Coming from the Philippines where adorning homes with Christmas decorations has become a national pastime that begins in September, my first impression was that Australians weren’t very keen on Christmas. I couldn’t get used to Santa in a body suit, trading turtlenecks for singlets, or a “white Christmas” referring to spending time in Bondi beach.
It’s taken almost five years but the Aussie Christmas has certainly grown on me. This year we spent Christmas day at my Aunt Jenni’s house in Canberra. I meant to share these pictures with you sooner but it’s taken me awhile to rouse myself from the food induced coma brought about by the eating binge over Christmas.

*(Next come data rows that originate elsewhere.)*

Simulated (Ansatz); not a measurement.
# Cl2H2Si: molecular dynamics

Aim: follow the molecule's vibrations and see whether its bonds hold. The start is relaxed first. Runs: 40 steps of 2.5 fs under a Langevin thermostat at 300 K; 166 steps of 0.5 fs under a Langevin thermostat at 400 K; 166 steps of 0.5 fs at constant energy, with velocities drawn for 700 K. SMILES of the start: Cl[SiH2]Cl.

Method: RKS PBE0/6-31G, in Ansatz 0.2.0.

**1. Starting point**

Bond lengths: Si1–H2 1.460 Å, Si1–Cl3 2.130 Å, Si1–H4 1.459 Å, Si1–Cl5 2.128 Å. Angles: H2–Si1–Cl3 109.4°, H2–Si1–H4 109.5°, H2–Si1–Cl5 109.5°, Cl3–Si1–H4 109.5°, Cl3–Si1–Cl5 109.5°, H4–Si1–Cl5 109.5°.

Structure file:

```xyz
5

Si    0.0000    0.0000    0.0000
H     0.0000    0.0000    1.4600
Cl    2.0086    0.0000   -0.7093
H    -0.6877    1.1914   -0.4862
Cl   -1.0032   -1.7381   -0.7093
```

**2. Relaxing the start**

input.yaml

Our celebrations kicked off with a few of the guys playing cricket in the backyard. Some of us stayed indoors to help prepare Christmas lunch, or, more accurately, pretended to help prepare lunch but really stood around the kitchen counter and steal scraps of food while no one was watching. In between the test match and food preparations we opened our Christmas gifts… unless of course the gifts were coming from me as I hadn’t gotten around to wrapping the gifts, I told everyone I was being environmentally friendly.
Hat’s off to Jenni for preparing a wonderful Christmas meal. On the menu this year was a White Cooked Chicken with a Ginger & Shallot sauce which was a recipe from Stephanie Alexander, Roast Beef with horseradish dressing, the juciest Glazed Ham made by the Blog Monster , Turkey, and Prawn Salad with string beans freshly picked from my Aunt Jenni’s garden. For dessert we had what I’ve known for the last five years as Aunt Jenni’s Berry Pie (but more on that later).
The day after, what was supposed to be an exclusive “man-cursion” organized by “The Puncher”, turned into an expedition which included the men, the kids, and a few brave ladies that decided to make a trek to Corin Forest for some alpine bobsledding then a dip at Gibraltar Falls. The other contingent had their own adventure which involved hunting for bargains during the Boxing Day sales at the mall. Both groups met back up at Jenni’s house for a late lunch (of whatelse? Leftovers!) before heading home.
So back to Jenni’s Berry Pie. This pie has been so popular with my family that the day my Mom learned how to make it, she made it twice because one pie didn’t last long enough. I think in one week she must have made it six times and this is one pie that my husband says he will never get sick off. You might remember that I’ve mentioned how much I love Jenni’s recipes before because she’s all about simple and delicious – this pie is a perfect example. It takes ten minutes to put together, no mixer required and it lends itself well to using tinned or frozen fruit (now I’m all about seasonal and fresh produce but how absolutely practical is this pie?!)! It was during this trip that I learned that this was originally a Nigella Lawson recipe – well, what do you know – my first Nigella recipe!
This year, the one thing that really made my Christmas was being able to spend it with the people I love most. Over the Christmas weekend I had 100% attention of my husband (who finally turned off his blackberry for an extended period!), my parents came from the Philippines, all my siblings, nephews and other extended family. So if this is what Christmas in Australia is all about… bring on 2011!
Simple Berry Pie
I mentioned earlier you can make this pie with tinned or frozen fruit – and we’ve experimented with peaches, mangoes, apples (add cinnamon) and berries – all with great results. I believe Nigella’s original recipe was made with frozen cranberries so you might want to give that a try too. To make this pie, I used a 26 cm wide pie dish.
- 500 grams frozen berries (substitute with fruit of your choice)
- 50 grams butter
- 45 grams caster sugar
- 175 grams flour
- 175 grams caster sugar
- 1/2 teaspoon baking powder
- 2 eggs
- 125 ml butter plus a little more for greasing, melted
- handful of flaked almonds
- 30 grams demerara sugar (optional)
- Pre-heat the oven to 150c, fan forced.
- To make the berry compote, in a saucepan mix the berries, sugar and butter and bring to a simmer until the berries have thawed.
- In a large bowl, mix the flour, 175 grams of caster sugar and baking powder. Add the melted butter and the eggs and mix until you get a smooth batter.
- Grease the pie dish with a little butter and spread around a half of the batter on the bottom of the pie dish. Next, using a slotted spoon, spoon the berries on top (you will notice that it might be quite watery, don’t worry as this will dry out while baking) then top with the remaining batter, spreading evenly to cover.
- Top with the flaked almonds and demerara sugar and bake for around one hour. For the last 15 minutes cover the pie dish with some aluminium foil to prevent the top from browning too much. Serve with cream.